October 10, 1994|PATRICIA WARD BIEDERMAN and DOUG SMITH | TIMES STAFF WRITERS

To the wonderment and, no doubt, perplexity of hundreds of thousands of daily commuters, it rises in Sepulveda Pass like a 14th-Century mountaintop stronghold.

Sprawling along a ridge line high above the San Diego Freeway, the emerging structure of box-like buildings and interlocking walls presents a portentous visage of money and power.

Up to 800 workers at a time, like the craftsman of a medieval city, stride its scaffolds laying Italian marble, scurry over its Olympian terraces planting trees by the thousand and scale its three-quarter-mile elevated causeway laying track for the tram that will someday connect this enclave on the hill to the world below.

Without so much as a sign to identify their purpose, they could as easily be erecting a hotel for the unconscionably rich or a retreat for an order of ascetic monks.

Neither commercial nor reclusive motives, however, are behind one of the largest construction projects under way in the western United States. The emerging wall of marble is to be a stronghold of the arts: the future home of the world's most formidable private arts institution, the J. Paul Getty Trust.

Already 10 years in the making--and still three years from its scheduled 1997 opening--the $733-million Getty Center is now about half completed, a milestone that has prompted Getty officials to conduct an open house this week.

The informal tour Thursday will give the local news media a look inside the 110-acre college-like campus that will consolidate the Getty's Malibu museum with the trust's art history, education and conservation programs, now in rented quarters in Santa Monica and Marina del Rey.

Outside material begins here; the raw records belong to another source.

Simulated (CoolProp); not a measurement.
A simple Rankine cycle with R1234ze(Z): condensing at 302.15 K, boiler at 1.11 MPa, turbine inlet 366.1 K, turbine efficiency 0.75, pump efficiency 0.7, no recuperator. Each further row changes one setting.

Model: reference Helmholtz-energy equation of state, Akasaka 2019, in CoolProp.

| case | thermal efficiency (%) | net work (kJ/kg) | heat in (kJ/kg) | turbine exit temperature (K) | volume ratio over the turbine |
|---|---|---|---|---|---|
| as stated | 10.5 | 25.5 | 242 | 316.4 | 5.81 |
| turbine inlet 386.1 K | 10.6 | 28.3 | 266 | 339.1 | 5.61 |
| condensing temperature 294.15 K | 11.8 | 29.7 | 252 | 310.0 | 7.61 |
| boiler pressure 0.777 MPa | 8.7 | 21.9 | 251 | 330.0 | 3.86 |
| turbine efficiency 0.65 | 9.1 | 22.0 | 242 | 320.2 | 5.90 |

The scale and ambition of New York architect Richard Meier's project have touched off a flurry of debate.

While a minority of critics decry the center's provocative location and massive profile, no one denies that the Getty Center has already established itself as the Los Angeles cultural landmark to eclipse all others.

"If God had the money, this is perhaps what he would do," said the prickly Los Angeles design critic Sam Hall Kaplan, who was prepared to hate Meier's architectural statement but found he couldn't.

"The statement . . . is that this is a cultural institution here for the ages, not a passing indulgence, not a deconstructionist exercise by yet another narcissistic architect, of which there are many."

Less sanguine observers have faulted the center as elitist, remote and confusing, comparing it to the Getty Trust itself.

"Looking up from the freeway below, motorists will see a series of mostly windowless marble cliffs, some as high as 120 feet above the slopes from which they spring," critic Leon Whiteson wrote in The Times.

Noting that most of the criticism comes from the East, Kaplan said he detects a hidden envy that Los Angeles, and not New York, has the Getty, whose ambition, as New York Times architecture critic Paul Goldberger concedes, is "to spring full-blown from the brow of this hill in Brentwood as the world's largest, richest, most comprehensive and most ambitious institution in the visual arts."

Local commentators, indeed, can hardly restrain their expectation that the consolidated prestige of the Getty will elevate Los Angeles to the cultural status of New York and Paris.

"It will become one of the must-visits for anyone who has traveled," said Los Angeles city Planning Director Con Howe. "Anyone will consider it as important as the Louvre or the National Gallery."

Howe, formerly a planner in New York City, said the Getty Center will be different from other great museums like the Metropolitan or the Pompidou because Los Angeles is a different kind of city from New York or Paris.

Elaborating on that theme, architect David Martin said freeways have replaced rivers and grand boulevards as travel arteries.

"I think it's important for Los Angeles to have it along the freeway," Martin said. "It reminds all of the million or so people who drive it every day that there is a part of our culture that has to do with art and fineness and education.

"I don't think that's a bad idea to have in everybody's face every day," he said.

The quintessential Los Angeles creation, the Getty Center may become the world's only important urban museum that will never be "discovered" by a tourist rambling the byways of a strange city.

Visitors, who may need reservations to get in, will ride a Euro-style tramway from a six-level underground garage beside Sepulveda Boulevard to a formal transit stop atop the hill.

From there, the 700 Getty employees will angle north toward the working end of the institution containing administrative offices and the bulk of the Getty's other arts programs.

The hilltop complex will also feature a cafe, a restaurant, a 450-seat auditorium, gardens, fountains and panoramic views of the mountains, the Pacific and the city skyline.